Question: What is the purpose of fasting in Judaism?

Dear Rabbi,
Can you explain the purpose of fasting in Judaism. I would like to know how and why fasting came to be an acceptable demonstration of piety? I am also thinking of Isaiah 58.5 when the Lord speaks of the kind of fasting He requires.
Thank you, Sam

Answer: In Judaism, the purpose of a fast is to lower the volume on our physical pursuits in order to focus more acutely on our spiritual selves. This facilitates the process of "teshuva" - literally "return." We return to G-d, and to our essential state of purity.

In the Book of Esther (4:16), Esther agreed to see the King uninvited, and asked the Jewish people to fast for three days beforehand. Esther called for a fast, knowing that through soul- searching the Jews would forge a spiritual connection necessary to make her mission successful. And it paid off, for indeed the Almighty sees and hears everyone at their time of need.

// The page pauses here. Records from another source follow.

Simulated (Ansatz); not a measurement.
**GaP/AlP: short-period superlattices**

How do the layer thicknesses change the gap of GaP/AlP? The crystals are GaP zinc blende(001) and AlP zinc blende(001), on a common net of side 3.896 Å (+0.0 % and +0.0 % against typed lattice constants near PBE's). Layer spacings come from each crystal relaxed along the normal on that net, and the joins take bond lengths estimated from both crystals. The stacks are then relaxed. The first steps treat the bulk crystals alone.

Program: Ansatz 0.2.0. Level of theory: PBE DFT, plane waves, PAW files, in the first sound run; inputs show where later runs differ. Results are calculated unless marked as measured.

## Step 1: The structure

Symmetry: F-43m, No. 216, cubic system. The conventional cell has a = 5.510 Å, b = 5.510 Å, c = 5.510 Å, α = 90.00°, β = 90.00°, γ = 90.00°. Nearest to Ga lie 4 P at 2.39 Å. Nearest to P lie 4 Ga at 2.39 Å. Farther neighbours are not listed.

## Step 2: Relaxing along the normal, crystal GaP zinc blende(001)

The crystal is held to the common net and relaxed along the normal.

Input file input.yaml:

Similarly, there was another fast during the Purim story: The Jews fasted and prayed on the 13th of Adar in preparation for their defense against Haman's decree. The Torah prescribes that whenever a Jewish army goes to war, the soldiers should spend the previous day fasting. This ensures that when they go out to battle, the soldiers will be well-focused on the fact that success or failure is in the hands of God. And the fact that the soldiers are physically weakened when the battle begins assures that any victory cannot be attributed to physical prowess!